Yeah, I was kind of the mentality of "Well, if its HDMi, its basically single link DVI..." Of course, it is its own standard, CEC is probably the simplest way of achieving this, there is a CEC-serial bridge, various websites have them. I've looked into them before, before I started using all Macs because of my job. The old Pi sees little use these days =(

The thing with the CEC-serial bridge is, do I spend $x on this device, to save $y worth of power over z period of time, and at the end of the day, am I making an acceptable ROI? YMMV. I just had this same debate with a bloke from the Czech Republic about the Australian Government incentive scheme for household solar panels, and no energy storage facilities. Again, YMMV.


On Fri, May 16, 2014 at 6:45 PM, Steve Simon <steve@quintile.net> wrote:
i believe that this works for vga attached monitors, vesa says that when the clocks
disappear on the sync the monitor should shutdown.

the raspberry pi uses hdmi and also it doesn't use a vesa bios, it has a gpu bios
which does a similar job but is not standardised, and, though it is documented,
it can be tough to use (for me at least).

i am happy to be contradicted on any of this of couse.

-Steve




On 16 May 2014, at 04:53, Shane Morris <edgecomberts@gmail.com> wrote:

This might be wildly off the mark, but is there something VESA related to do this, VGA monitors, et al?

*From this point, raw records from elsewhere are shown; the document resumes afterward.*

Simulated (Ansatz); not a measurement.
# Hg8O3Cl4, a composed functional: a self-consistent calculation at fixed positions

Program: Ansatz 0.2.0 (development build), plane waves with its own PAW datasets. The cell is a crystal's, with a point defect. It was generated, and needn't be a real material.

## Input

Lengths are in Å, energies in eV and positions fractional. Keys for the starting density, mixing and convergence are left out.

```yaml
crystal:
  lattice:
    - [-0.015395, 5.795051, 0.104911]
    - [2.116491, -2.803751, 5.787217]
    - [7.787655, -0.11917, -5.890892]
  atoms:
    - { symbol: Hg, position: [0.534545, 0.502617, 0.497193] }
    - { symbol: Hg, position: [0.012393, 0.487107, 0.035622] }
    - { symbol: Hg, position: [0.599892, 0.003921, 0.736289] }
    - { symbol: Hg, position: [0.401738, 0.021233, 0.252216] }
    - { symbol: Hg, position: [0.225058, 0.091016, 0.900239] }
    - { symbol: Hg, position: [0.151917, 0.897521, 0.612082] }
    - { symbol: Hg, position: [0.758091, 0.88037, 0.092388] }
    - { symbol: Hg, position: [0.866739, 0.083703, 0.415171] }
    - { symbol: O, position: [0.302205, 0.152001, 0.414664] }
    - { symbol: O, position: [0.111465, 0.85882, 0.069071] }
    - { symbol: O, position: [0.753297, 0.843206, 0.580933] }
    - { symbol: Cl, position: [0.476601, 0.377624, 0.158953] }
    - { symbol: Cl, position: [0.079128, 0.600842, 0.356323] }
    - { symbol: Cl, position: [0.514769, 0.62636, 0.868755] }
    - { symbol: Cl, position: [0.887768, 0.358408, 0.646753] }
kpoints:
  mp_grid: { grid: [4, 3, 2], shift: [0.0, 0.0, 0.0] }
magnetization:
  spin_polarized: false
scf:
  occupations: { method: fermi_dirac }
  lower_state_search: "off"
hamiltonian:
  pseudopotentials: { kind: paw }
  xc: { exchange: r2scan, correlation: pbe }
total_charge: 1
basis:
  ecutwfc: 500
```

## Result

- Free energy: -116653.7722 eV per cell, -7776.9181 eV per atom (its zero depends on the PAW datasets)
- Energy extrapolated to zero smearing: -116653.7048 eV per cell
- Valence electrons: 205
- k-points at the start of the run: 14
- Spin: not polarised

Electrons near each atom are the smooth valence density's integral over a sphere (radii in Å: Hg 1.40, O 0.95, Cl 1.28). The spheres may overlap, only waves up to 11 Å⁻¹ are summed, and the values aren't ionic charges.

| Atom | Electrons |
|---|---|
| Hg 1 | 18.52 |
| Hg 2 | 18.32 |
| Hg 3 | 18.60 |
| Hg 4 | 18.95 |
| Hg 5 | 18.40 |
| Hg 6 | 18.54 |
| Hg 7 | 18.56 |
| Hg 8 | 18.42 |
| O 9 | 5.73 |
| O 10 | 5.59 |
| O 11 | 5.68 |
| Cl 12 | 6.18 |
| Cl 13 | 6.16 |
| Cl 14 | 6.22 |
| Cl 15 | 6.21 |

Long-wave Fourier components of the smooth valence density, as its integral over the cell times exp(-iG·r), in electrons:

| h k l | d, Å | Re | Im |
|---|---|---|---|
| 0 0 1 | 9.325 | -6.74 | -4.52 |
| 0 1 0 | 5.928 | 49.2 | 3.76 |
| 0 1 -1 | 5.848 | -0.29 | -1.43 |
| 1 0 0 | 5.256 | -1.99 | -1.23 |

I prepare to stand flamed. ^.^


On Fri, May 16, 2014 at 8:26 AM, Bakul Shah <bakul@bitblocks.com> wrote:
On Thu, 15 May 2014 22:04:34 BST "Steve Simon" <steve@quintile.net> wrote:
> Its just wonderful to have a raspberry pi as a plan9 terminal,
> but the energy saving of the pi is outweighed by the monitor I use.
>
> The Pi's display code blanks the screen after a while but this does
> not shutdown the monitor.
>
> I dug a little and it seems I need to send CEC (Consumer Electronics Control)
> messages over HDMI - Via a Pi GPU entrypoint.
>
>
> Porting libcec looks a little painful especially as I only need to be able
> to send two messages (turn on and turn off).
>
> Anyone know anything about this stuff? is CEC what I need or is there some
> other (simpler) way?

May be use a gpio pin to control a switch?!